Horrible Bosses (2011) - Can't Stop the Movies
Can't Stop the Movies
8Jul/110

Horrible Bosses (2011)

Danny no longer writes for Can't Stop the Movies, and can be reached at his fantastic site Pre-Code.com

This is it, this is what I've been waiting for. A movie about the economy, a movie about what a shitty world we live in, a movie that's billed as a comedy but has dark currents swirling beneath.

And then there are an egregiously large amount of jokes about male rape. But that's funny, right? Is not forced homosexual anal intercourse hilarious every time it's mentioned?
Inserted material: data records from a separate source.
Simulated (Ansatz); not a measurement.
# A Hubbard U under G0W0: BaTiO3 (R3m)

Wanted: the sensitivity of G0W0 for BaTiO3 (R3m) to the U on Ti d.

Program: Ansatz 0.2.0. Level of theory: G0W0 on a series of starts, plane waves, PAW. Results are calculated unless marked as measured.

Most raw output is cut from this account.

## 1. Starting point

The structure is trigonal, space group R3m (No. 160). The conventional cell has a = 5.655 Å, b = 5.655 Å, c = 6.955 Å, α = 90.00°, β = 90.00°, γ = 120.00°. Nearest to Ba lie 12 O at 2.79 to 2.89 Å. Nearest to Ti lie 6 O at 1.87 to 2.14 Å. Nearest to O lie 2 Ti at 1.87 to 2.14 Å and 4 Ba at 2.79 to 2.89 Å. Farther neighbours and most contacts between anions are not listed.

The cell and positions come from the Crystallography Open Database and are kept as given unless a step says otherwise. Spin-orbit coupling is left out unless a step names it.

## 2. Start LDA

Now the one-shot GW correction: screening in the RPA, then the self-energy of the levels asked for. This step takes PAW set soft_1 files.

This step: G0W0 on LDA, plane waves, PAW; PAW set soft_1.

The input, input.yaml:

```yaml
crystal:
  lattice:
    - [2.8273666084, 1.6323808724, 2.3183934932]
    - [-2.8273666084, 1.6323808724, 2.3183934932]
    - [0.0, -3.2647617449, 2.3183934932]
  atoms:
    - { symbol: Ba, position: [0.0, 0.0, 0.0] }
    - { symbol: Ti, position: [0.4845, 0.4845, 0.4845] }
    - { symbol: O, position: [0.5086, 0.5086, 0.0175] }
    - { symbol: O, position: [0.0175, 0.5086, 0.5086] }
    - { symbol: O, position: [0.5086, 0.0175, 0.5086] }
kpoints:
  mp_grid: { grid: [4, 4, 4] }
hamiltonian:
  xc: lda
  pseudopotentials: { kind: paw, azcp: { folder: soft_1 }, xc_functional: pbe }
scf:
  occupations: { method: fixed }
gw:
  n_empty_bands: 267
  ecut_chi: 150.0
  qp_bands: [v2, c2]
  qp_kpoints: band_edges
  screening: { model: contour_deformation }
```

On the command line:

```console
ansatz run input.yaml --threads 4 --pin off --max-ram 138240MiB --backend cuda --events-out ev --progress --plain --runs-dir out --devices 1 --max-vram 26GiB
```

Okay, okay. I won't pretend that rape jokes ruined a movie for me, as Horrible Bosses is fitfully funny: mostly smiles rather than laughs. Considering the other cinematic comedy gems dealt with this year, it may almost be a glowing recommendation.

"Jason, you have a little brown on your nose."

It stars three men all in desperate straights: Jason Bateman has Kevin Spacey refer to him as his little bitch. Jason Sudeikis is bowing to every one of Colin Farrell's cocaine fueled demands. Charlie Day is degraded by Jennifer Aniston's constant advances. And so these men must murder their superiors.

Like the movie acknowledges, it's Strangers on a Train and Throw Momma From A Train plus one. What one generation sees as a thriller, the next sees as a comedy, and the one after that apparently sees as trains being too damn old fashioned, it's time for a fucking Toyota Prius.

All of the cast of actors is game for escalating level of ridiculousness. Considering that Aniston and Sudeikis are both veterans of The Bounty Hunter, this a fairly spectacular accomplishment. The bosses relish their roles with a vicious glee, with Aniston turned into a fantastical sexual object of the highest degree.

This is your movie made by straight white males for straight white males. As a straight white male, I suppose I shouldn't complain quite so much, but watching a Barbie doll dancing to the whims of others is a little off-putting. It's great to have a woman play a sex addict (and god knows that we'll never see a movie that reverses the genders and plays it as a comedy), but it would be nice if this didn't define her personality to such an extent. Spacey's character has a thing for cats, Farrell's a thing for nunchucks, but Aniston just wants sex. Is there no relief?

Oh me, oh my, no more pie.

The film's undercurrent, about the desperation that all employees endure in the hopes of success and discovering self worth, become moot by the end. The film's darker tones have a layer of paint and gloss that feels undeserved, as their small successes are invariably small.

The three main characters suffer lives of anonymous toiling, and the best they can do when the same shit happens again is to keep their heads down. It's a victory by defeat. Appropriate, yes. Cathartic, no.